0

I'm processing a bunch of text-based records in csv format using Dask, which I am learning to use to work around too large to fit in memory problems, and I'm trying to filter records within groups that best match a complicated criteria.

The best approach I've identified to approach this so far is to basically use Dash to group records in bite sized chunks and then write the applicable logic in Python:

def reduce_frame(partition):
    records = partition.to_dict('record')
    shortlisted_records = []

    # Use Python to locate promising looking records.
    # Some of the criteria can be cythonized; one criteria
    # revolves around whether record is a parent or child
    # of records in shortlisted_records.
    for other in shortlisted_records:
        if other.path.startswith(record.path) \
            or record.path.startswith(other.path):
            ... # keep one, possibly both
        ...

    return pd.DataFrame.from_dict(shortlisted_records)

df = df.groupby('key').apply(reduce_frame, meta={...})

In case it matters, the complicated criteria revolves around weeding out promising looking links on a web page based on link url, link text, and css selectors across the entire group. Think with given A, and B in shortlist, and C a new record, keep all if each are very very promising, else prefer C over A and/or B if more promising than either or both, else drop C. The resulting Pandas partition objects above are tiny. (The dataset in its entirety is not, hence my using Dask.)

Seeing how Pandas functionality exposes inherently row- and column-based functionality, I'm struggling to imagine any vectorized approach to solving this, so I'm exploring writing the logic in Python.

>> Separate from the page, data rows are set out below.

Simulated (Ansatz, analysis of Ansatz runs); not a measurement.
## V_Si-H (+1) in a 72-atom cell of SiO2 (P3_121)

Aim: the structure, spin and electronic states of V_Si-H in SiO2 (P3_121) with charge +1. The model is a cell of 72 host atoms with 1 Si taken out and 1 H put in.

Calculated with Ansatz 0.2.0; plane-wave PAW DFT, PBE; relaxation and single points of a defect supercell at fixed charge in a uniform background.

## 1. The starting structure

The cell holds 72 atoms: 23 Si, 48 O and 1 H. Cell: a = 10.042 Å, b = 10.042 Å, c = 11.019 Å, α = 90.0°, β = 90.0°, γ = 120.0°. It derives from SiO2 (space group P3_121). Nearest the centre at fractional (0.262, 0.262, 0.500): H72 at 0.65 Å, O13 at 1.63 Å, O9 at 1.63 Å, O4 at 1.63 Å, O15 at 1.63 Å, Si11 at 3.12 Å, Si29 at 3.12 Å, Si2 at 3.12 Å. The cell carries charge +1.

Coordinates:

Is the above the correct way to proceed, or are there more Dask/Pandas idiomatic ways - or simply better ways - to approach this type of problem? Ideally one that allows to parallelize the computations across a cluster? For instance by using Dask.bag or Dask.delayed and/or cytoolz or something else I might have missed while learning Python?

Denis de Bernardy
  • 75,850
  • 13
  • 131
  • 154
  • Kind of hard to know whether vectorization is possible or not without knowing the logic. But you might want to [check this out](https://stackoverflow.com/questions/26187759/parallelize-apply-after-pandas-groupby) – rafaelc Jul 24 '19 at 16:38
  • @rafaelc: nah, trust me, vectorization isn't much of an option insofar as I've been studying the docs and SO for the past weeks. Think with given A, and B in shortlist, and C a new record, keep all if each are very very promising, else prefer C over A and/or B if more promising than either or both, else drop C. Re the question you linked to, the parallelization I need is before the groupby, hence my using Dask. The partitions in the apply are a few hundred records max and comfortably fit in memory. – Denis de Bernardy Jul 24 '19 at 16:41
  • Please take a look at [How to create good pandas examples](https://stackoverflow.com/questions/20109391/how-to-make-good-reproducible-pandas-examples) and provide a [mcve] for your problem including sample input and output so that we can better understand and help you – G. Anderson Jul 24 '19 at 16:43
  • @G.Anderson: I'm not looking for code, I'm looking for an Dask/Pandas expert who can confirm whether the approach is correct or if there's a better way. – Denis de Bernardy Jul 24 '19 at 16:44
  • Again it's really difficult to say, **especially** with the groupby. While many things can be done with `groupby.apply` there are a lot of intelligent and sneaky ways to first create the condition then use one of the `groupby` functions that have a cythonized implementation. The former will be a slow loop, the later orders of magnitudes faster. – ALollz Jul 24 '19 at 16:46
  • @ALollz: I've edited the code in the question slightly, to highlight why I do not think it can be cythonized. – Denis de Bernardy Jul 24 '19 at 17:39

1 Answers1

1

I know nothing about Dask, but can tell a little on passing / blocking some rows using Pandas.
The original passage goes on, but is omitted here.